I had to take a bus trip (to rent a car) once and never will I do that again. It’s scary enough trying to navigate these steep, serpentine, mountain roads (with out guard rails). Doing it in a huge bus with a reckless and drunken driver is even more fun. One hour into the two hour journey the driver stops for a rest break. Mind you he didn’t announce anything, just stopped, opened the door and got out. Given that I have the continence of a 93 year old woman I hopped out and followed only to find our trusty driver doing two shots of brandy and one of espresso. That’s actually how most people drink all day and night around here. The legal limit for DUI is an intervenes drip of vodka with a cocaine straw hanging out your nose. I did wear my seatbelt the rest of the way.
Every morning when I go to get my daily loaf of crusty bread, the bar is filled with cops, plumbers, teachers, housewives, anybody and everybody. All happily drinking their morning brandy and smoking their cigarettes. Most bakeries are also bars, actually almost everything is also a bar. That’s one of the first, coolest things I noticed coming here three years ago for vacation, was that EVERY supermarcado is also a bar. The wives do not have to nag to get their husbands to go shopping here.

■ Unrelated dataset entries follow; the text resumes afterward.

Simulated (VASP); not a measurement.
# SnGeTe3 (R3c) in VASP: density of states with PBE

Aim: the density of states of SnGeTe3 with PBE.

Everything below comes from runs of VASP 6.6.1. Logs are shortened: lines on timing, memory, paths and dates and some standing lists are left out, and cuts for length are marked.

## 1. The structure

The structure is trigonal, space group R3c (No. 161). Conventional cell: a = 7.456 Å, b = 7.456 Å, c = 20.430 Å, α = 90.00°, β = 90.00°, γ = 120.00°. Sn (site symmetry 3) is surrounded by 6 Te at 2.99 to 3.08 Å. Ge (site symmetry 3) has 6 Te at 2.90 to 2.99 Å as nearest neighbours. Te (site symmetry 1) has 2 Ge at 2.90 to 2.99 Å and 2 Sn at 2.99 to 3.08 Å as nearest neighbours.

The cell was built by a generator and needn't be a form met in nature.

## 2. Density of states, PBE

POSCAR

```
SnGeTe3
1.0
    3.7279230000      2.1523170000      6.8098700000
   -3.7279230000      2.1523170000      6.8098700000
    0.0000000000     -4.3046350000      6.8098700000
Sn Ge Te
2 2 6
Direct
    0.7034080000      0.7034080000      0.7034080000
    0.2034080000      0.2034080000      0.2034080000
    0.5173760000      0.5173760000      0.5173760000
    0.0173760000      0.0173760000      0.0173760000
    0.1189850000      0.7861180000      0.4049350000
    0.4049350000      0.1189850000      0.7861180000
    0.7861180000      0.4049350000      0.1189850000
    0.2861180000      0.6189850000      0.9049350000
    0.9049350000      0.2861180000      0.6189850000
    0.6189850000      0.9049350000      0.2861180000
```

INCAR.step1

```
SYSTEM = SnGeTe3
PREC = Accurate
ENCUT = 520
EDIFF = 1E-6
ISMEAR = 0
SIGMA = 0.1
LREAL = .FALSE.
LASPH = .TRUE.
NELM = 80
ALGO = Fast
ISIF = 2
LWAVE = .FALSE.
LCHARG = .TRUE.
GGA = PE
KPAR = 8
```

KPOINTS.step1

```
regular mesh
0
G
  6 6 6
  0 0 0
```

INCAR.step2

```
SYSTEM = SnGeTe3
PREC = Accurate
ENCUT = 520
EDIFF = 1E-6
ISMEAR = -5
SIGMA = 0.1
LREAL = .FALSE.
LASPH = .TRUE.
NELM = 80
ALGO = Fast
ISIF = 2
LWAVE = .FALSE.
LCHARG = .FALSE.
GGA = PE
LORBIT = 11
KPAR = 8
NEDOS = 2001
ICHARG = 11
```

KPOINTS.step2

The bars do not shut down here like they do back home. When I first moved here and still drank that really did my head in. When you are subconsciously expecting last call and it never comes, it’s easy to end up staying out until five or six am. Everyone does that here though and then rest,…repeat. Ad Infinitum.
It’s just the same as everywhere else in that after a few too many the real fun starts. Then come the arguments, drama, fights, staggering, puking, and passing out. Going into a town the morning after a major fiesta, it’s not at all uncommon to find several normally respectable men lying in the street after a ‘good’ night. Alcohol does provide us with the wonderful pleasure of slipping down the evolutionary scale a few notches. This allows us to become one with our ever attractive animal underside. Always being ruled by emotion rather than intellect, which always works out so well.
It’s cosmically ironic that a couple months after moving here I decided to do myself a favor and quit drinking and smoking. Oh well, so much for the promised land.